There is also something new called Evilities, which is the Disgaea version of Pokemon abilities, inane automatic powers specific to each character. How do you earn new ones? By spending more Mana of course…

That’s basically the playing of Disgaea 3 but multiplied by say a hundred hours or so. It’s the usual same great quality controls and gameplay of the series married by two big things: The step backwards to the grid map started with Disgaea 2 and the repeat of the Lunar 2 magic experience error. Just remember Nippon Ichi to ask yourselves, “Whatever happened to Working Designs, anyway?” Oh yeah.

Control and Gameplay Rating: Good

5. Replayability

In order to do everything in Disgaea 3, you’re going to have to play for hundreds of hours.

Yes, you read that right. HUNDREDS. There are so many optional quests and such an emphasis on uber stat micro-management that you could play only this game for a year and still have lots of stuff left to do. For those of you who just want the story, that’s about 50 or so hours, depending on how much you muck about with the Item World, Class World, Homeroom and things like that.

Thankfully the game can accommodate casual interest as well, but it really is geared for multiple playthroughs and for hundreds of hours of mindless mayhem.

Replayability Rating: Unparalleled

6. Balance

The problem with Disgaea 3’s emphasis on routinely battling so your characters can hit level 9,999 is that you are often going on these Item World quests and thus getting your characters up to levels far beyond what they need to be at for the actual story based bits of the game. Do I really need a character at level 436 when the end boss is only 90? But it can and will happen due to the nature of the game. This leaves things pretty unbalanced, but in your favour.

Against your favour those is the occasional random enemy in the Item world like say a level 2500 pirate when your characters are in their 30’s. Ouch. Again it’s random, but it’s still badly balanced.

In the game’s favour is your ability to vote on stronger or weaker enemies, but if you’re doing a lot of exploring or munchkin’ing your guys, then it has little to no affect.

If you’re playing just to beat the game for the sake of story and stick to that, you’ll find a well crafted nicely balanced title, but if you do any veering off, get ready for a massive cakewalk except for the occasional random rare occurrence. Or the after game optional battles.

Balance Rating: Poor

7. Originality

Although the very core of the game is the same as it has been for five years, or rather 8 years if you want to go back to Rhapsody for the real core, Disgaea 3 brings a lot of new elements to the series. Between stealing pirate ships, going on the Diez Gentlemen quests, and all the new optional bits, the game does feel like a lot of internal tweaking has been done to it.

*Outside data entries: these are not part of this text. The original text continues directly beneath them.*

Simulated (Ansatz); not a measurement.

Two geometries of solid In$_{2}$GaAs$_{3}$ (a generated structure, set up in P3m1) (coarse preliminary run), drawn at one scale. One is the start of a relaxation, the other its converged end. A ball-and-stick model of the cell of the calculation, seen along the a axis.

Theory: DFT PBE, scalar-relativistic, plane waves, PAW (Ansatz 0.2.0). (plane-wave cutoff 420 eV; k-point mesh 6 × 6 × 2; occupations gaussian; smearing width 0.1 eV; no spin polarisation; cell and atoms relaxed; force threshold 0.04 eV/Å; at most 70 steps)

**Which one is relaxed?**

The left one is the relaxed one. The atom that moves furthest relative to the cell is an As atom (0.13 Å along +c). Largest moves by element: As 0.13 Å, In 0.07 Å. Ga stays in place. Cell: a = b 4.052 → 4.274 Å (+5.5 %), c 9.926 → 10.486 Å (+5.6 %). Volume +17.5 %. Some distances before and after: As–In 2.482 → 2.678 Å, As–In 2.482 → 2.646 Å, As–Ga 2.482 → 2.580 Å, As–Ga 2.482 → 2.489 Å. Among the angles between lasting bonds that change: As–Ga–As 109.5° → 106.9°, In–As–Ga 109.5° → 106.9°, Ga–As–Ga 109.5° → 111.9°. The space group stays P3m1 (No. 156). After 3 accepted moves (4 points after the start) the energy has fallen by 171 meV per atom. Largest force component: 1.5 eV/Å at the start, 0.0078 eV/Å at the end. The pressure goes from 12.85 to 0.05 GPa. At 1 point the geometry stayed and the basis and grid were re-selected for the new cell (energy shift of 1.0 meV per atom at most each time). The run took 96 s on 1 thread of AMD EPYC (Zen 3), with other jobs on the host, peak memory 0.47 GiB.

Still though, this is the eighth Nippon Ichi SRPG to hit US shores in as many years, and they are all mostly interchangeable. There’s a lot of customization to D3, and that helped it a bit here, but when the game is still using sprites from 5 years ago, you know that there’s also a lot of resting on one’s laurels with this series.

Originality Rating: Bad

8. Addictiveness

Although D3 is definitely flawed and still a notch below the first Disgaea and Makai Kingdom in terms of quality, it’s still exceptionally fun to play and I was easily sucked in. I spent far more time with this game then any other title I’ve recently reviewed, and that’s mainly because I could! The title was that deep and there was also something new to make, explore or kill that I was never bored and always having fun. I love a good SRPG, and considering that this year has only seen crap like Rondo of Swords and R-Type Command, Disagea 3 was a breath of fresh air in terms of quality, if not originality.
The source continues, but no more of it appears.